Capturing The Lives of Others

There are a few things that may immediately strike you about German director Florian Henckel von Donnersmarck, creator of the Oscar-nominated East German espionage drama The Lives of Others:

The first is obviously the length of his name, which would be a 53-point Scrabble word without any bonuses if you could even find a board that could accommodate it, let alone be able to play more than 7 letters and use proper names. The second is that the man is a giant, not just tall or “big-boned”, but he’s reportedly 6′ 8″ which allows him to tower over everyone even when sitting down for an interview.

The third and most important thing about Florian (as we’ll call him to retain our sanity) is that he has made an amazing film, one that has been hailed for its insightful look into pre-reunification Germany and the techniques used by the East German government’s state police (AKA the Stasi) to keep its artistic community under control. It wasn’t too surprising when Florian’s film was nominated as one of only five foreign films to make the cut for the Oscars, continuing Germany’s run in recent years of fine historic dramas.

“It’s hard to describe your own film,” Florian said during a recent interview with ComingSoon.net, when asked by a fellow journalist if he saw his film as a political thriller. “The distributor in Germany offered me the first shot at cutting my own trailer and I thought about it and then said ‘No, you go ahead and do it’ because it’s so hard to sell your own product and see what would be commercially appealing about it.”
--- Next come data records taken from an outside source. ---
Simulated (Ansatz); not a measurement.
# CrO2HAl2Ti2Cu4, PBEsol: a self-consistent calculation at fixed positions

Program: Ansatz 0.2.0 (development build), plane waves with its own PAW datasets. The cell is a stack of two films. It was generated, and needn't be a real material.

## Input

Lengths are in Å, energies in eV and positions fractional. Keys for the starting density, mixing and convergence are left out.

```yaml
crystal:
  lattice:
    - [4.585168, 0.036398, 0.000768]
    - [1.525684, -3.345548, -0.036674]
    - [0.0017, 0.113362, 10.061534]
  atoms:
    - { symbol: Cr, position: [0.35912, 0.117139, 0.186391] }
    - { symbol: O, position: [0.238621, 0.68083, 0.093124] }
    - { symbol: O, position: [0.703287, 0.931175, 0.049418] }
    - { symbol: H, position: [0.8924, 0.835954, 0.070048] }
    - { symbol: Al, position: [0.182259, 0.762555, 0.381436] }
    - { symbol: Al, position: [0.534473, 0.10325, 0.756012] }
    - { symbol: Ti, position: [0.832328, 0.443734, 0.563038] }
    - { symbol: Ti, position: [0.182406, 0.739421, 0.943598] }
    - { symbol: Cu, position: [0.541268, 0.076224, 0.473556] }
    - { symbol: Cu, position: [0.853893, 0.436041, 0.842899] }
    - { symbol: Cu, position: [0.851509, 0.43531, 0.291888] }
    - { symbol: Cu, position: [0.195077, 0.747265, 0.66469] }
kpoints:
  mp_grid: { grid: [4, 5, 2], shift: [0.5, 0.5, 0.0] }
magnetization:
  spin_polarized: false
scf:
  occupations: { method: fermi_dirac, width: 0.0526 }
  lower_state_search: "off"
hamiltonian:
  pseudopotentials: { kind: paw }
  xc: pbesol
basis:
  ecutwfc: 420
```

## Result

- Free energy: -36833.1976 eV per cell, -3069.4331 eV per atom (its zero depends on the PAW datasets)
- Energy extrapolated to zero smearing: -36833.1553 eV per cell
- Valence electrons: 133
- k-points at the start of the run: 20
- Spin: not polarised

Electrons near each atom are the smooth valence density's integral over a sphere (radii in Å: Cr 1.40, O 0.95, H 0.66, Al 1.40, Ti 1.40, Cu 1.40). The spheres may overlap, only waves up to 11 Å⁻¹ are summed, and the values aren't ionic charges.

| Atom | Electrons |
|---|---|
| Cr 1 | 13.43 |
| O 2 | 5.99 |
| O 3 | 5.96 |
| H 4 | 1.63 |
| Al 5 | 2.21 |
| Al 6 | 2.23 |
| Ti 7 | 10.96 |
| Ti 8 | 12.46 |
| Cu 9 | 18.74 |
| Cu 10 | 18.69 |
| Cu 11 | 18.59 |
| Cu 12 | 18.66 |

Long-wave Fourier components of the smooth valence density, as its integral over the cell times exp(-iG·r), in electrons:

Since his film deals with a famous playwright and what happens when he’s put under surveillance by a high-ranking rival trying to steal his actress girlfriend, Florian discovered some interesting things about how writers fit into the former East Germany. “A writer in the GDR was to the Stasi the most dangerous creature of all,” he told us. “They actually had a very unusual system. It’s quite complicated, but I think it’ll give you some idea how the Stasi operated with artists. They knew that once a writer became famous, he was almost untouchable. They couldn’t really do anything serious to him without provoking so much protest in the East and in the West. What they tried to do is they tried to find and target artists and writers who were not yet famous. They’d use schools as informers on who was writing what kind of poetry that may be interesting. They’d find some 20-year-old guy who’d written some poems, so the Stasi would arrest him and put in jail for five years, after which, this person would not feel the need to write again. They’d get them while he was young, destroy the talent and ambition, and the loss was never noticed, because nobody else knew that this guy would have become a major writer. The strange thing that happened from this was that the writers that became known and famous felt that they had done so without any contact from the Stasi, but actually, they had been very carefully selected by the Stasi, because everyone else had been weeded out. The strange thing is that even the ones that were the most dissident among the famous writers were actually very moderate.”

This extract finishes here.